Outside of China, even staff have trouble pronouncing its name. It should be pronounced "hwa-way," but "people say it in all sorts of ways," says Robert Fox, the chief branding officer of Huawei's wireless-product line.
China is famous as the factory to the world, but even its best companies enjoy little if any fame. That paradox has become a vexing problem for China's leaders. The nation is now too rich to continue growing at a double-digit pace by simply putting more peasants to work in factories, and then underselling its Western, Japanese, and South Korean competition. The job of making cheap clothes, toys, and electronics is moving on to even cheaper labor markets, like Vietnam. In a March report, Premier Wen Jiabao called for China to create companies that can innovate and churn out "brand-name export products"—meaning companies with reputations for quality, innovation, and service so strong that customers are willing to pay a premium for their products.
The global financial crisis adds urgency to the campaign, by raising the prospect of a prolonged slump in demand from Western consumers, who are turning to value brands they trust at a time when China's reputation for quality has been savaged by product-recall scandals. During a Guangdong road trip in April, Wen called the crisis an opportunity for Chinese firms to innovate and expand abroad. Beijing has ordered state banks to make tens of billions of dollars in loans available to firms eyeing the global market.
Visit Huawei, however, and you get the sense that none of its executives hears the call. The company has built its success the old-fashioned Chinese way—by selling to other businesses, rather than directly to consumers around the world, and by competing on price rather than on innovation. Its founder and CEO, Ren Zhengfei, is the anti–Steve Jobs—he has never given an interview to the foreign press. (NEWSWEEK's requests for an interview were declined.) Huawei Internet routers and cell-phone switches (with names like Quidway-S9300 Series Terabit Routing Switch and GSM/UMTS Home Location Register 9820) are used by many of the world's biggest telecom carriers, including the likes of Vodafone, providing phone service to more than 1 billion people worldwide. That means one out of six people on the planet uses Huawei hardware. But because Huawei rarely sells goods directly to consumers, few people outside of China know about its products.

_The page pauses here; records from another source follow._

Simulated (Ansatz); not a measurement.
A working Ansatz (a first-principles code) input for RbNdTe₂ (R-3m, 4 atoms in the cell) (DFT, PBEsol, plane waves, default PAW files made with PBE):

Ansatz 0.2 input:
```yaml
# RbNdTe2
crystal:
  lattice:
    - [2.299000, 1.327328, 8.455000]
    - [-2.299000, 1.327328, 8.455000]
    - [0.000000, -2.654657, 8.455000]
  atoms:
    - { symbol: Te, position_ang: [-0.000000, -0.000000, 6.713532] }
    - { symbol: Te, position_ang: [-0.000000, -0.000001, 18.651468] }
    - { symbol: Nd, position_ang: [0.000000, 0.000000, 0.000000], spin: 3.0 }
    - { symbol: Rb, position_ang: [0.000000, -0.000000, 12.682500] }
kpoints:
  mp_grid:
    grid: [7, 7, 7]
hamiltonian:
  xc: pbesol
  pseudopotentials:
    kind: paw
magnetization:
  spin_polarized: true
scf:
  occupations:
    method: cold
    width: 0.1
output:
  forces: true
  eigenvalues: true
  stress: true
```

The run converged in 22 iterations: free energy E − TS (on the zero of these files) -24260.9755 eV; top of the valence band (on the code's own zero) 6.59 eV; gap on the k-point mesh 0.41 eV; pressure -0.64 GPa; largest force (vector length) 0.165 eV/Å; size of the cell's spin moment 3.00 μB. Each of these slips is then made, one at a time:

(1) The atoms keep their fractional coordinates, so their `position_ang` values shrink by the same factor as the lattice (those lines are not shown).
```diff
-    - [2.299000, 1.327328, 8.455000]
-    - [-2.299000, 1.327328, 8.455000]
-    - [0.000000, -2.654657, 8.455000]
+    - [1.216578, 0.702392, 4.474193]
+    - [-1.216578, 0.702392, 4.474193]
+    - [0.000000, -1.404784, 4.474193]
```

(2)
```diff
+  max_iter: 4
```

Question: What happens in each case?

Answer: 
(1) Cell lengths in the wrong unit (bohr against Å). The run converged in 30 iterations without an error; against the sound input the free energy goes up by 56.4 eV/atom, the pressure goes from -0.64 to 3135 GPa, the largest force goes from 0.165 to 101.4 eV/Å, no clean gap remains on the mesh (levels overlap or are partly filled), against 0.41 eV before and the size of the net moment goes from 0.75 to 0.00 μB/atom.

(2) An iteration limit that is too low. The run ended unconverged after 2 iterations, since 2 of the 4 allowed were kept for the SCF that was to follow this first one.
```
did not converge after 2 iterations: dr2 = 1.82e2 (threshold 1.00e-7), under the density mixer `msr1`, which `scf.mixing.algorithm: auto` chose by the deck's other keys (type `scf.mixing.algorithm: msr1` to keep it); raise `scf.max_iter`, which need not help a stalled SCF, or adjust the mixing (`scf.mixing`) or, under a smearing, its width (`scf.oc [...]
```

While Huawei has invested heavily in research and development and boasts of filing the highest number of patent applications globally last year, much of its "innovation" has gone toward tweaking existing technologies to meet the demands of industrial customers. Two of its most recent products are bulletproof equipment for a Mexican telecom operator and gear capable of withstanding Russia's frigid winters, hardly items the average consumer is clamoring for. "Even when it's our product that's out there, the end user may be completely unaware," says chief branding officer Fox, adding that because the company's "whole motivation" is to serve its industrial customers, that lack of brand visibility is "a strength."
Huawei is typical of China, where most multinationals still sell mainly to other businesses. The latest Boston Consulting Group list of 100 "global challengers," or firms "disrupting the established order of many industries," includes 36 Chinese companies, more than from any other country, and most even more obscure than Huawei. Wanxiang sells joint bearings, Midea sells electric fans, and so on. The few with any name recognition bought it by purchasing foreign brands, and with only limited success. Lenovo bought IBM's personal-computer manufacturing unit for $1.75 billion in 2006, but has struggled to expand sales abroad and is now focused mainly on protecting its market share at home. Haier, China's biggest manufacturer of home appliances, has carved out a share of the low-price global market, and has been trying to go upmarket by buying a foreign brand—most recently taking a 20 percent stake in Fisher & Paykel, the luxury New Zealand label. Haier's biggest problem is a perception that its products are cheap, says Paul French, chief China analyst for the Shanghai-based consultancy Access Asia. "To go into the high end, they'd have to completely rebrand."
The simplest explanation for China's failure to build global brands is cutthroat domestic competition. In most product categories, hundreds or thousands of firms compete for domestic market share, leaving profit margins razor thin. China has 150 firms licensed to make cars and other motorized vehicles, and more than 500 bicycle manufacturers. And because foreign brands have taken much of the market's high end, most companies are forced to compete on cost, leaving little room for investment in R&D or marketing. China's weak protection for intellectual-property rights—the patents and ideas that are the solid core of any brand—makes it risky for companies to invest heavily in innovations that could make them famous worldwide but could easily be stolen by rivals at home. Finally, the recent string of product recalls—including poisonous pet food and faulty tires—has left consumers wary of made-in-China goods. A report last year by Interbrand, a London-based consultancy, found that 66 percent of 700 international business professionals cited "cheap" as the attribute best describing Chinese goods. Only 12 percent of respondents said that made-in-China quality was improving. Eighty percent said a "low quality" reputation "most prevents Chinese brands from succeeding in overseas markets."
The mix of solid engineering and marketing razzle-dazzle that goes into a brand like Google or Nike is an art, and mastering it still evades China Inc. Buying it at auction has evaded Lenovo and Haier, and likely will fail the latest bidders: Beijing Automotive Industry Group is making a play for GM's Opel line, and Sichuan Tengzhong Heavy Industrial Machinery has reached a tentative agreement to buy the Hummer brand—which, in any event, is largely discredited in the West for its gas-guzzling signature vehicle. Most mergers fail when both companies are in rich countries, and mergers between the West and China are even more prone to culture clash, but that won't deter others from trying. Since last December, China's banks have given hundreds of billions in loans to help companies expand, according to state media. "If the crisis gets worse, there will be more companies with formerly strong names that will be on the block for relatively small sums," says Hong Kong design professor John Heskett. "Chinese businessmen are very pragmatic, and there could be a trend toward more brand buying."